Relaxed Paul puts on a show
Marlborough snooker ace Greg Paul turned on an unexpected masterclass at the Clubs of Marlborough competition night recently.
Playing in the Crucible snooker interclub competition for Simmons Transport, Paul compiled an outstanding break of 64 which could quite easily have culminated in a century-plus break.
He had already completed the pairs competition that night, having played by his own admission, below par, so expectations leading into his singles match against Steve Roberts were not high.
"I basically relaxed and didn't put pressure on myself and played how I know I can. It's like golf – it's a mental game."
Roberts began well, compiling a neat break of about a dozen points and Paul replied with a good first-up shot, as he recalled.
"I slotted quite a nice difficult red to the top corner. After that it was quite blurry until I got to 63. Then everyone had started watching, I sunk another red then I missed a relatively easy black with a real chance that could possibly have cleaned up the table. There were 35 points left on the table when I missed."
Paul is a vastly experienced and talented snooker and pool player so while some may have been surprised at his top-class break, it's certainly not the first time he's achieved it.
"My highest break was 93 playing at home back in the days when I practiced daily. I scored a 77 break at the old Workingmen's Club in the 1990s."

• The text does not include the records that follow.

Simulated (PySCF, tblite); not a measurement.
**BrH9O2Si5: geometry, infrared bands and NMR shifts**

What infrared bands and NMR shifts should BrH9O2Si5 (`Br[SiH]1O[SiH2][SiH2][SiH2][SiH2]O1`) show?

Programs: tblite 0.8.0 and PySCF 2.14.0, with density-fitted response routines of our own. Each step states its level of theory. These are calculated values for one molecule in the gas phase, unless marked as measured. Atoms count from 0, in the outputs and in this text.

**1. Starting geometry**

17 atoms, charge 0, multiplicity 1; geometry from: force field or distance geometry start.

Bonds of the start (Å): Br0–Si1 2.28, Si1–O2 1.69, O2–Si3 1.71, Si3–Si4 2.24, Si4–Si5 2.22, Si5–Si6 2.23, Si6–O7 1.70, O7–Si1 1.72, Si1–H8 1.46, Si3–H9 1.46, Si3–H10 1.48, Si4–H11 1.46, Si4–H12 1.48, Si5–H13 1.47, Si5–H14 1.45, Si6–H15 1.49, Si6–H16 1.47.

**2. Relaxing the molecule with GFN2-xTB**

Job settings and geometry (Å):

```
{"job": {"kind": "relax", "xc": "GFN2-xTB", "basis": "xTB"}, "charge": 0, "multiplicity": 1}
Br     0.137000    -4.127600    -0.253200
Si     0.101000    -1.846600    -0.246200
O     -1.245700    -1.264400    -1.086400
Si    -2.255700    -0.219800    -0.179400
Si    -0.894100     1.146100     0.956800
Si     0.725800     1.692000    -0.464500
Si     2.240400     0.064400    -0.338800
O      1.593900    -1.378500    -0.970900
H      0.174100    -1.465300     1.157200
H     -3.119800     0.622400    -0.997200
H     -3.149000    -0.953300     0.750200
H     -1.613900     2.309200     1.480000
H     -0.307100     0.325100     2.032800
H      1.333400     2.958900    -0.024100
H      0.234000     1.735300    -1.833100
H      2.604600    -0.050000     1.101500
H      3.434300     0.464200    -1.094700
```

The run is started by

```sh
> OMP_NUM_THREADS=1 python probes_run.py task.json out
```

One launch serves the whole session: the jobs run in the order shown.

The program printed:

Snooker is like any other sport, the more you play it, the better you get Paul said. "The key to being a good player is table time. Once you have learnt the skills of the game it comes down to table time and then it's a mental game.
"You try and get into the zone. Most of the time when I'm at the table I can't hear a thing. If I can, I know I'm not focussed.
"Getting in the zone. That's what all sports people aspire to be in. It's a good feeling when you are in the zone."
Paul has won several snooker titles including the Marlborough Open. While the game is not as popular as it was in the 1980s and early 90s, Paul said the weekly Monday night Crucible interclub competition at the Clubs of Marlborough was very good and provided good competition.
Four teams contest the top division Crucible Trophy. They are Redwood Tavern, Simmons Transport, Presidents and Sounds Hire, while Ray Barrett Builders, Whistlers, Pink Flamingos, an all-female team, and After Shocks contest the second tier Crucible Plate.
There are now 50 players participating each week and another 20 playing in the Tuesday afternoon over-55 years division competitions, running through until November.
Paul is equally skilled on the pool table, having played firstly for Redwood Tavern and now the Clubs of Marlborough team. He's represented Canterbury and Marlborough in eight-ball.
What's the big attraction of the two games?
"I love winning. I like the analytical side of the games. Standing back and working out how to pot the balls, thinking several shots ahead.
"The challenge is to execute it. You aren't playing the opposition, you are playing what's on the table. That's how you should look at it, but you can tailor your game around your opposition. Play tighter against some players."
Interclub pool is played at the same venue as the snooker but on Tuesday nights and Paul is part of a strong Marlborough team preparing to take on Nelson this month, in Nelson, and later in the year trying to win back the Seddon Shield against Westland, West Coast, Buller and Nelson.
Paul has obviously retained his good form from the snooker table, a game which he said helps your pool skills considerably. Last weekend at Timaru, playing at the South Island pool champs, he made the last 10.
Anyone wanting to play competition pool or snooker is welcome to come along. While teams are generally filled at this stage of the year, there are often gaps to fill.